Alliance for Fair Food Amplifies Call for McDonald’s to Work with Farmworkers

Farmworkers’ Truth Tour heads toward corporate headquarters in Chicago

March 28, 2006

Press Contacts: RFK Memorial Center for Human Rights (Amanda Shanor, 203-247-2195); the Presbyterian Church (U.S.A.) (the Rev. Noelle Damico, 631-371-1629); Interfaith Action (Brigitte Gynther, 239-986-0688); Student Farmworker Alliance (Sean Sellers, 239-821-5481); National Economic and Social Rights Initiative (Cathy Albisa, 917-407-0857).

Immokalee, FL — As the Coalition of Immokalee Workers (CIW) launches the “McDonald’s Truth Tour 2006: The Real Rights Tour,” the Alliance for Fair Food (AFF) amplifies its call for McDonald’s to work with the Florida farmworkers to improve workers’ wages and ensure the full participation of farmworkers in the protection of their own rights in the company’s supply chain.
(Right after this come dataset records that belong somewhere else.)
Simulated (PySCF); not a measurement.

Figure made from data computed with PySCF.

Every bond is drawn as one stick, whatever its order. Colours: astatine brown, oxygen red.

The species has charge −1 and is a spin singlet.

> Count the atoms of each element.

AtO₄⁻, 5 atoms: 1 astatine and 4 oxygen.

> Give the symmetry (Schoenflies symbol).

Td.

The Real Rights Tour will pass through seventeen cities and culminate in a march and mass rally at the Rock n’ Roll McDonald’s in Downtown Chicago on Saturday, April 1st. The rally will feature farmworkers from the CIW, as well as Stewart Acuff, Director of Organizing for the AFL-CIO, and national leaders from the human rights, student, and religious communities.

“All along the tour route, students, religious congregations, labor unions and community groups are sponsoring educational forums, turning out for protests at McDonald’s restaurants, and providing food and housing for the workers. Through these actions, consumers are amplifying our call for McDonald’s to work with the CIW to ensure its food is not just fast, but also fair” said the Rev. Dr. Clifton Kirkpatrick, Stated Clerk of the General Assembly of the Presbyterian Church (U.S.A.). “The AFF is an incredibly broad and strong base of consumers, and we are growing daily.”

Instead of working with the Coalition of Immokalee Workers – the southwest Florida-based farmworker organization that led the successful and precedent-setting Taco Bell boycott – McDonald's has chosen to devolve responsibility for farmworkers’ poverty wages and lack of rights to its suppliers while simultaneously claiming that the conditions in its tomato supply chain are satisfactory.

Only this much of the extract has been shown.